Huffpost Comedy
The Blog

Featuring fresh takes and real-time analysis from HuffPost's signature lineup of contributors

John Blumenthal Headshot

Enough Already With LOL

Posted: Updated:

Emoticons and smiley faces are nauseating enough, but "LOL" really drives me nuts. Call me a curmudgeon, but whenever I see those three idiotic letters, I either cringe or FLTU (Feel Like Throwing Up.)

First of all, very few people laugh out loud, especially at Facebook entries, most of which, as we all know, are insufferably mundane and usually not even remotely humorous. One has to wonder why people feel compelled to inform their friends that "I put my shirt on backwards this morning! LOL." Or "I left a blueberry pie in the oven and it burned to a crisp! LOL."

Hilarious stuff right?

Then there are the many offshoots of LOL, such as LMAO (Laughing My Ass Off) or ROTFLMAO (Rolling On The Floor Laughing My Ass Off).

Rolling on the floor? Seriously? Who does that? Nobody. Dogs roll on the floor when their backs itch. Insane people roll on the floor for reasons that only they comprehend. People who hurt themselves or have cardiac arrest sometimes roll on the floor. But nothing is that funny.

I think some of it stems from insecurity. In other words, many LOL abusers are not certain that others will find their words funny, so they feel the need to inform them that what they have just written should be taken in jest.

I find that insulting because it implies that I'm so stupid that people have to tell me what's funny.

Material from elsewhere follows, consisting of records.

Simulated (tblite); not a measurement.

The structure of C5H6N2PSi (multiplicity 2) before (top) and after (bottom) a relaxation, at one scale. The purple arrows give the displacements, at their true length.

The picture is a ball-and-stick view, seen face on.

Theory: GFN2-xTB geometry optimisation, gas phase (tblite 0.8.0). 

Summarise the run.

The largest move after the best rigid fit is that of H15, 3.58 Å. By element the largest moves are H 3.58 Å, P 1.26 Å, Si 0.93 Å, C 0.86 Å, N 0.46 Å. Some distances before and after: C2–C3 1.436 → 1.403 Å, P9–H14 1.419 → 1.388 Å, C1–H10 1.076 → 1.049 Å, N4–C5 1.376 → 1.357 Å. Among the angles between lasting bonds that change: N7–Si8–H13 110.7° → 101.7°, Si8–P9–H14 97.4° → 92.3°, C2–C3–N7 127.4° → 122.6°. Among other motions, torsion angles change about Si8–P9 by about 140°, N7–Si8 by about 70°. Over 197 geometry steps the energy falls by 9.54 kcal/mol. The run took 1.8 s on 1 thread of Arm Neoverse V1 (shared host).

It's also incredibly lazy. If you write something idiotic on Facebook and your friends feel like they should comment because you recently commented on their last idiotic entry, they'll take the easy way out and just write LOL because they can't think of anything to say.

This means that you're a far cry from laughing out loud and that LOL is even more bogus. You just want to make your friend know that you give a shit, which you really don't. It's nothing more than a feeble attempt at quid pro quo. You respond to me, I'll respond to you.

(Even lazier are those on Facebook who can't come up with anything halfway intelligent or amusing to write and haven't got the energy to even type three letters. These people just tap "like," so they'll go on record as having responded to something they may not have even read.)

Not that I do this very often, but I recently posted an entry on Facebook decrying the use of LOL, and suggesting that it be replaced by CTM (Chuckling To Myself), although even that is unwarranted 99 percent of the time, but at least it's somewhat less inane than LOL.

I received 37 comments and 14 "Likes." Some of the responses suggested alternatives such as LS (Lightly Snerkeling) and COASD (Choking On A Stale Donut), and SC (Smirking Cynically), and AAYJDI (Amazed At Your Jaw Dropping Idiocy and LAYNWY (Laughing At You Not With You.)

None of these solve the problem, but it's a start.

My favorite LOL story involves a friend of mine who for years thought LOL stood for Lots Of Love. She would use it to close many of her emails. God knows whether she ever received an email informing her that someone had passed away and responded with her heartfelt condolences, ending the email with LOL.